Yet despite the power and reach of U.S. cultural influence on the island, the relationship between U.S. and Cuban culture was not simply one of unilateral domination. In some respects, it was precisely the unfulfilled aspirations for material well-being, efficiency, and progress unleashed by the North American consumption ethic that fed popular support for the revolutionary struggle in the 1950s, ironically contributing to a growing nationalist and vaguely anti-American impulse. But Cuban culture was not exclusively defined by its ties to the North. Spanish and African (as well as more broadly European) influences—whether in literature, art, food, music, religion, or language—remained vital as well, contributing to what Fernando Ortiz called a rich ajiaco, or stew, of hybrid practices. Cubans often “Cubanized” U.S. pastimes and products, turning them into something their own, something that most Americans might not even recognize. For example, while baseball became by far the most popular sport on the island, Cubans developed their own distinctive style and traditions surrounding the game.
Cuban culture also profoundly influenced aspects of American culture, despite being seemingly outmatched in size or reach. This was most apparent in the arena of music. Just as American jazz left an enduring mark on Cuban music, inspiring the emergence of big-band mambo in the 1950s, for example, Cuban rumba, mambo, and cha-cha-cha shaped everything from U.S. commercial kitsch (Perry Como’s 1954 hit “Papa Loves Mambo” comes to mind) to avant-garde “Cu-bop” jazz pioneered by Dizzy Gillespie and Stan Kenton. Cuban band leaders like Pérez Prado and Xavier Cugat toured the United States extensively, driving dance crazes across the country. Less known is that a Cuban baseball player of likely mulatto descent played in the Major Leagues well before Jackie Robinson broke the color barrier for African Americans.
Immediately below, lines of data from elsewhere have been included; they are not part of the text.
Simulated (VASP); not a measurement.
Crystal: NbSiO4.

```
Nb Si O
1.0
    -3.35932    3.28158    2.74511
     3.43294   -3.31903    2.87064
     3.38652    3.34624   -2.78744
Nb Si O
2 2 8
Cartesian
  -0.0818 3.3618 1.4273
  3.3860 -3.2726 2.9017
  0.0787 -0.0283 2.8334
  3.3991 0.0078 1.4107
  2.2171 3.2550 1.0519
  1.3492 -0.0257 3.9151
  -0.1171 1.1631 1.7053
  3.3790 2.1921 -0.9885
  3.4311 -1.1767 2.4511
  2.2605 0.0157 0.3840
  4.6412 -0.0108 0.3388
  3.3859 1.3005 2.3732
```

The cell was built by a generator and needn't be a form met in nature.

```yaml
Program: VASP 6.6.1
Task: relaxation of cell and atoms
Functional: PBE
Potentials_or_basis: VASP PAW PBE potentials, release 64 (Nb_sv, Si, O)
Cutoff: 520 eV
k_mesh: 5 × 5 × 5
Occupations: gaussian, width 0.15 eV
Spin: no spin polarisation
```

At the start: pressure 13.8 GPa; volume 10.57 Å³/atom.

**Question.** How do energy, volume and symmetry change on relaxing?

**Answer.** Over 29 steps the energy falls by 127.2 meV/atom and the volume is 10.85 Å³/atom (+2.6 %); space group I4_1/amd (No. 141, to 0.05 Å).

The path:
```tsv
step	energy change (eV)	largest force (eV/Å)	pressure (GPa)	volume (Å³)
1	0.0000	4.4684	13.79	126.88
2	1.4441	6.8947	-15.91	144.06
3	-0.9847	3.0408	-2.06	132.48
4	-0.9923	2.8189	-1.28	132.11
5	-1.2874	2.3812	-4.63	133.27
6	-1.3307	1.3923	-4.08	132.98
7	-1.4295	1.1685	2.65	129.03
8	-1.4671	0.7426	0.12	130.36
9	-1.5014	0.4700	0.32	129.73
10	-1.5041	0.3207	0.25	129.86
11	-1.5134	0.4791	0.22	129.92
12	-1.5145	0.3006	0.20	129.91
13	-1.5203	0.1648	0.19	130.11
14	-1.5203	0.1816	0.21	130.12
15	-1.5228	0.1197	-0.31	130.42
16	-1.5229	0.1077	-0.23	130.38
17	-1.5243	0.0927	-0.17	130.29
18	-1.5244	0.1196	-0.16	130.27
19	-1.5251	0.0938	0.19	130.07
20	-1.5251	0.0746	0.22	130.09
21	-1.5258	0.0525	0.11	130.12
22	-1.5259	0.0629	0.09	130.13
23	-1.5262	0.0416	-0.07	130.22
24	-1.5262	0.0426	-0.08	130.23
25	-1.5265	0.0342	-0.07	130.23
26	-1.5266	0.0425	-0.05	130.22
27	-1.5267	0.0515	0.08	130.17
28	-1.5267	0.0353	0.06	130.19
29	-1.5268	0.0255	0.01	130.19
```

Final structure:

In these ways, prior to 1959, Cuban and American culture were deeply intertwined with one another, if not always in equal proportions. Many aspects of these linkages would be attacked in the postrevolutionary period as vestiges of Cuba’s neocolonial dependence on the North. Yet even in a context of polarized nationalism and economic isolation at the hands of the United States, cultural ties between the two countries would prove impossible to break entirely.